Tim: Two years ago, I couldn’t watch Eurovision because of Radio 1’s Big Weekend, and I was a bit annoyed but not so much because it was largely ballads, following Conchita’s 2014 victory. This year may well be the first year ever that I just won’t be bothered to watch, as we’re jam packed with ballads – very, very, dreary ballads.
Tom: Of course we are: because Ukraine won.
Tim: Finland’s entry, favourite somehow of both the public and international juries, is no exception to this.
Tom: I let out an “ugh” half way through that and turned it off. It is a lovely song in isolation, and I can see why it won, but it’ll likely match all the others and just sink to the bottom.

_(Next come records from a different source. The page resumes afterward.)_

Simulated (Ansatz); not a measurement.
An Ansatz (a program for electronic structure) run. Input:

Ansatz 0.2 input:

Tim: Second place in both, though, was this vastly more acceptable entry.
Tim: Before you jump in: yes, the X-Men/kryptonite lyrics are awful (and not least because of the fact kryptonite would have no effect on X-Men whatsoever, even if it did exist in the same universe as them).
Tom: Okay, good, because I was about to take serious issue with that. I mean, that’s not even comic book nerdery, that’s anyone who’s seen a superhero movie in the last ten years.
Tim: And yes, those dancers in the background make no sense at all in any way. However – and I feel this is going to be something of a running theme this year – at least it’s active, it’s loud, there’s a beat to it, hell, there are proper explosions.
Tom: I don’t think it’d take victory, but at least it’d stand out.
Tim: It’s not perfect, I know – but it’s so, so much better. AAAARGH.